First, import the Cohere library and create a client.

PYTHON
1# ! pip install -U cohere
2import cohere
3import json
4import numpy as np
5
6co = cohere.ClientV2(
7 "COHERE_API_KEY"
8) # Get your free API key here: https://dashboard.cohere.com/api-keys

Step 1: Generating search queries

Next, we create a search query generation tool for generating search queries from user queries.

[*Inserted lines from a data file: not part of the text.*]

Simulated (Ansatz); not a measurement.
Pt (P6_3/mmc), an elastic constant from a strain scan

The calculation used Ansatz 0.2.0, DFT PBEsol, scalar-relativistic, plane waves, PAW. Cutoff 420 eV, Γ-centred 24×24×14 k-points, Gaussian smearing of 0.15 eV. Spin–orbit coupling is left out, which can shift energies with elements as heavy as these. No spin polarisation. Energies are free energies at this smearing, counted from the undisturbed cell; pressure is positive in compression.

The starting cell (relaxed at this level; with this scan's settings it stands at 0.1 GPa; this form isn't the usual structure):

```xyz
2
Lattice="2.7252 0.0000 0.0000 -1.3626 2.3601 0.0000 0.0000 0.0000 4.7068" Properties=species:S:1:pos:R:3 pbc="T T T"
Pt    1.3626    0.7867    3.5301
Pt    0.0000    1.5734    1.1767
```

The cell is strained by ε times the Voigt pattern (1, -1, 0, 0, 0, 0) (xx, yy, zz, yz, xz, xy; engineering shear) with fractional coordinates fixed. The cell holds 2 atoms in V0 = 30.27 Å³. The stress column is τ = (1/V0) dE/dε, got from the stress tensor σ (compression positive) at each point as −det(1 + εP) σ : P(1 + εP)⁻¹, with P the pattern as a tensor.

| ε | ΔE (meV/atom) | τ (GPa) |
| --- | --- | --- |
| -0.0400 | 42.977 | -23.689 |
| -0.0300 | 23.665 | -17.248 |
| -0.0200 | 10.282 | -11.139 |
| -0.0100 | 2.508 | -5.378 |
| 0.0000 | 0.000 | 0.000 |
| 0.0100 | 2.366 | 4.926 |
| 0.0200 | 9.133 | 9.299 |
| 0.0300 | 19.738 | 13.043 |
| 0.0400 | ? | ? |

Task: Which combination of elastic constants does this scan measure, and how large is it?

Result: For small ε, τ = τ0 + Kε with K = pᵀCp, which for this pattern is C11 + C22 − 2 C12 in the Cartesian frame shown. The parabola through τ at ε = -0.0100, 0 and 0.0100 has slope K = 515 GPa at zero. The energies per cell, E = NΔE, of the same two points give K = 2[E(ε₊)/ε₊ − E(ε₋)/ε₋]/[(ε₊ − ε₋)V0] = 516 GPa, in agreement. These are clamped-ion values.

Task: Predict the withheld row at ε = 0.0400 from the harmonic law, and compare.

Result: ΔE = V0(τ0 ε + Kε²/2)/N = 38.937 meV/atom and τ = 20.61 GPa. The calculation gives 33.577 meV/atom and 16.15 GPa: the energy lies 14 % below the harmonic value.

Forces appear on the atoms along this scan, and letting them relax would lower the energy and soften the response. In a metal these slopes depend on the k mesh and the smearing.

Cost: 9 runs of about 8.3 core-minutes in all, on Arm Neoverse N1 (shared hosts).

We pass a user query, which in this example, asks about how to get to know the team.

PYTHON
1message = "How to get to know my teammates"
2
3# Define the query generation tool
4query_gen_tool = [
5 {
6 "type": "function",
7 "function": {
8 "name": "internet_search",
9 "description": "Returns a list of relevant document snippets for a textual query retrieved from the internet",
10 "parameters": {
11 "type": "object",
12 "properties": {
13 "queries": {
14 "type": "array",
15 "items": {"type": "string"},
16 "description": "a list of queries to search the internet with.",
17 }
18 },
19 "required": ["queries"],
20 },
21 },
22 }
23]
24
25# Define a system message to optimize search query generation
26instructions = "Write a search query that will find helpful information for answering the user's question accurately. If you need more than one search query, write a list of search queries. If you decide that a search is very unlikely to find information that would be useful in constructing a response to the user, you should instead directly answer."
27
28# Generate search queries (if any)
29search_queries = []
30
31res = co.chat(
32 model="command-a-03-2025",
33 messages=[
34 {"role": "system", "content": instructions},
35 {"role": "user", "content": message},
36 ],
37 tools=query_gen_tool,
38)
39
40if res.message.tool_calls:
41 for tc in res.message.tool_calls:
42 queries = json.loads(tc.function.arguments)["queries"]
43 search_queries.extend(queries)
44
45print(search_queries)

Example response:

1['how to get to know your teammates']

Step 2: Fetching relevant documents

Retrieval with Embed

Given the search query, we need a way to retrieve the most relevant documents from a large collection of documents.

This is where we can leverage text embeddings through the Embed endpoint.

The Embed endpoint enables semantic search, which lets us to compare the semantic meaning of the documents and the query. It solves the problem faced by the more traditional approach of lexical search, which is great at finding keyword matches, but struggles at capturing the context or meaning of a piece of text.

The Embed endpoint takes in texts as input and returns embeddings as output.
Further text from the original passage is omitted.